Dates: June 29 - June 30, 2015
Place: Open Care, Frigoriferi Milanesi, Milano
Participants: Mark Vennegoor (Res Artis, Amsterdam), Michele Trimarchi, (Professor of Economic Analysis of Law and Cultural Economics, Rome); Marie Fol (Dutch Culture | TransArtists, Amsterdam), Gaetano Carboni (Pollinaria, Italy), Vytautas Michelkevicius (NIDA Art Colony, Vilnius), Emilio Fantin (Free Home University, Lecce), Amanda Abi Khalil (TAP Temporary Art Platform, Beirut); Bayan Al Barak Kanoo (Al Riwaq Art Space, Bahrain); Giuseppe Moscatello (Maraya Art Centre, Sharjah); Sara el Adl (Townhouse Gallery, Cairo); Farid Abdullayev (Yarat Contemporary Art Space, Baku).
The Meeting was created by FARE as part of AIR – artinresidence’s project, the Italian network of artist residencies (www.artinresidence.it). It was curated by Angela Serino, who also moderated the two day sessions.
Several definitions and perspectives have been used in the last few years to describe the value of artists’ residencies and to identify heir specific function in the attempt to understand where they stand as new institutions in the art field. For some, residencies are "forums of affinities" that bring together like-minded people in specific places imbued with history; for others, residencies are spaces that provide artists with facilities to carry out ambitious and innovative works that would not be realized otherwise. For others still, residencies are spaces that favor intangible production and open research processes and collaboration, with results that are only visible over time.
Considering this kaleidoscopic range of valuable possibilities, the International Meeting proposes yet another perspective. We would like to look at residencies as learning environments, places for collective and personal self-development that are complementary to the existing educational paths available for artists (i.e. Bachelor, Masters and PhD programs for the Arts), and to the educational programs offered by museums and art institutions.

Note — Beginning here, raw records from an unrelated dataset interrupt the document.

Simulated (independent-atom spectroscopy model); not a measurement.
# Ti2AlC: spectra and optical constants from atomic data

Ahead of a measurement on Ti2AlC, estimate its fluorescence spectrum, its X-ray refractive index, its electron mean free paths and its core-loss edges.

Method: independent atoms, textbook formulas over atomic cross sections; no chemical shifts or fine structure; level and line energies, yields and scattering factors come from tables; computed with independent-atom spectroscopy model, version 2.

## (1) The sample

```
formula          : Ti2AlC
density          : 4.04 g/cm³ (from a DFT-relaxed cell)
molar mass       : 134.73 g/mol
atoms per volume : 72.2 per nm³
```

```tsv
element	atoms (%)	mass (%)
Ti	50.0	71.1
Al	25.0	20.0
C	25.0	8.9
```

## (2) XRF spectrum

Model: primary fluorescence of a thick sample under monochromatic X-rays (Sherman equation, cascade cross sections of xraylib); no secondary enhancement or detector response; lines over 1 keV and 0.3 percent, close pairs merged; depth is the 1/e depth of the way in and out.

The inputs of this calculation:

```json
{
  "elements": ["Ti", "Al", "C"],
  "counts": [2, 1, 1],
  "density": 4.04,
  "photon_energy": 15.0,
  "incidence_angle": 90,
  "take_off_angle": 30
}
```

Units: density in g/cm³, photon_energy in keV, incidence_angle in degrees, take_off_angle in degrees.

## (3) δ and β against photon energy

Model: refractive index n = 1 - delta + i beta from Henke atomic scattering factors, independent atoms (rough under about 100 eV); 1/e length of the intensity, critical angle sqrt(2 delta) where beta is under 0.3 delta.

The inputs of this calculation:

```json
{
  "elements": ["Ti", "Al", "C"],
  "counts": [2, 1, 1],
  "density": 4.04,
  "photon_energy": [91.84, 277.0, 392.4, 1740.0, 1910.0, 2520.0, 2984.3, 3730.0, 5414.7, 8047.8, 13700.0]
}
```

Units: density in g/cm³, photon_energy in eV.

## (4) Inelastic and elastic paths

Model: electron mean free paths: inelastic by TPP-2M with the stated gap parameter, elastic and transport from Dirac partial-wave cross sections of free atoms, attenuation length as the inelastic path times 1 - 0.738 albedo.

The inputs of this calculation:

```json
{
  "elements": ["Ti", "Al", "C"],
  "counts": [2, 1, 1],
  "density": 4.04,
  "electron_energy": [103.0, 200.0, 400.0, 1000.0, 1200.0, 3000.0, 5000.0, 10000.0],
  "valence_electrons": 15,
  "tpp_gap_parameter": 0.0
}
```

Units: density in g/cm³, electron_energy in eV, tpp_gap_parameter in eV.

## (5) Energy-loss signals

We believe that the interruption of one’s daily routines, the variation of the perception of time, the focused moments shared by artists and professionals with their peers in a specific place, and the encounter with a new culture function as catalyst for processes of self-transformation, knowledge acquisition and circulation. The result of such processes is the production of a knowledge that is ‘unframed’, informal and uncertified. More particularly, the residency becomes an occasion for learning (or unlearning) ways of making and thinking for the resident artist, as well as for those who have contact with the artist during his stay (i.e. local artists, collaborators and other professionals, specialized and general public that take part in the activities developed by the resident artist).
We will talk about whether and how this occurs with directors and curators of residency programs coming from Italy, the Netherlands, Lithuania, Lebanon, Bahrain, Egypt, United Arab Emirates, and Azerbaijan.
Guests are invited to present and discuss their ideas of education and the production of knowledge through specific projects and programs of their organization, highlighting the function that each specific project has in its regional context.
The results of the International Meeting were published in the booklet "Residencies as Learning Environments". The booklet was conceived and edited by Angela Serino in collaboration with Marianna Maruyama, designed by suqrepubliq.it, and published by FARE.